So I told him, “If you must fear, fear the cot. One day it will stand! Chant ‘Ram, Ram’ all night.”

Five or seven days later he called me again. He said, “You’ve made my trouble worse. I called you to get a solution. Now I’m afraid even on the cot!”

I said, “Now become religious. These are the ways to become religious. Earlier you became religious only in airplanes—that happens only sometimes; will sometimes do? A person should be religious unbroken! Now do an unbroken recitation. Life is four days; remember Ram. How much life is left anyway? Even these four days are nearly over; the last hour is approaching. Now what sleeping? To sleep is to lose. Now chant ‘Ram, Ram’—all night, all day.”

People are living out of fear. And can you live that way? Then everything becomes fear. What in this life is not unfamiliar? Everything is unfamiliar. When the child comes… Purusottamdas, had you a bit of sense you would never have left your mother’s womb—because where to go into an unfamiliar world! You stayed nine months in the womb—it was familiar. To leave the familiar! And a more secure, more comfortable place you will never find again—impossible!

Scientists say that man’s search for happiness is actually the search for what he experienced for nine months in the womb. Unknown to him, the echo remains within: where have those days gone, those days of bliss! The womb is a supremely pleasant state. Inside the mother’s body is water at exactly your body’s temperature. Resting in that temperature is the most blissful condition—like lying in a bath with water at body temperature. And it isn’t just water; it contains the same chemical salts found in the ocean. Hence the body gets the chance to relax completely. Your body too is eighty percent ocean water. And the child floats in that water. No worry about food—not even about breathing. No exercise, no walks—no “go five miles a day, or your health will suffer,” no “eat spinach, or your health will suffer.”

A little boy said to his mother, “God is a strange fellow! He put the vitamins in spinach, and none in ice cream! If he had to put vitamins, he should have put them in ice cream. People would eat heartily. He went and put them in spinach—hardly edible—and we have to eat it every day.”

No need for spinach, no worries, no rent to pay, no electricity bill, no income tax—nothing. No government, no policemen, no teachers, no school. The child is carefree. He doesn’t even breathe on his own; the mother breathes for him. He gets all nourishment from the mother. For those nine months he lives in paradise.

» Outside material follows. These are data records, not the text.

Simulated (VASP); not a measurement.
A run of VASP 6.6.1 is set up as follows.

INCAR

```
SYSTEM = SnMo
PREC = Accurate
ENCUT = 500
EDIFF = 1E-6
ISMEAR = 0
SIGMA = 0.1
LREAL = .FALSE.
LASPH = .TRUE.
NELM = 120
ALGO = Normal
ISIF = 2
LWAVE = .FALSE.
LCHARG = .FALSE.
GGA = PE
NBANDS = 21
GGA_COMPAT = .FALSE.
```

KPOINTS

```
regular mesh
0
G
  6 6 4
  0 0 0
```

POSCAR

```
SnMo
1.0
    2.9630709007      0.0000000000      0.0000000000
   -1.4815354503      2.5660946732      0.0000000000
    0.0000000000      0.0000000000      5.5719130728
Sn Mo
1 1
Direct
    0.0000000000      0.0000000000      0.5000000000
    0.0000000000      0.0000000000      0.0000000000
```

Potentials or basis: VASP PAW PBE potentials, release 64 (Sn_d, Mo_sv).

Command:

Freud discovered that because of what the child experiences in the womb for nine months, man seeks happiness. Unknown to him, it is imprinted within that such a blissful state is possible. Then we build houses along the same lines; all our effort is to recreate that cozy state. But to recreate it we have to shoulder such anxieties that whatever little happiness may be in life gets lost.

If you were afraid, you wouldn’t be born. But it was your good fortune you had no awareness—you were born in unconsciousness; otherwise, “wise” people would never be born. They would remain inside, saying, “Why go, leaving our home! Our home is best!”

Now you say the path of sannyas is unfamiliar.

All paths of life are unfamiliar. What is familiar? Is love familiar? When you fell in love for the first time—was it familiar? When you fell and were exhilarated, delighted, when songs began to flow and flowers began to bloom—was that familiar? Yet you set out on the unfamiliar path—wherever it might take you. When you were touched by music and began to learn the veena—was it familiar how much practice it would take?

Someone asked Yehudi Menuhin—the famous violinist—“How much do you practice? It seems so spontaneous when you play.” Menuhin laughed and said, “Why wouldn’t it seem so! I practice eight hours a day. Because I practice eight hours a day, it seems spontaneous. If I don’t practice for three days, I begin to notice the mistakes creeping in. If I don’t practice for four days, the critics begin to notice. And if I don’t practice for five days, the general public begins to notice.”

When you listen to the violin, it doesn’t even occur to you how much labor is behind it—how much sadhana, how much tapascharya. Looking at a violinist you don’t think of austerity. You think of austerity when you see some fool sitting by a sacred fire. Is there any tapas in that? Smearing ash, lighting a brazier and sitting—is that tapas? The sitarist’s fingers become raw and bloody. After years of continuous practice, a heavenly music begins to arise from the strings. For years the chest aches, breath falters, blowing the flute; only then do life and breath enter the flute. That is tapascharya.

But the first steps must be taken into the unknown. You cannot know in advance what obstacles the journey will bring!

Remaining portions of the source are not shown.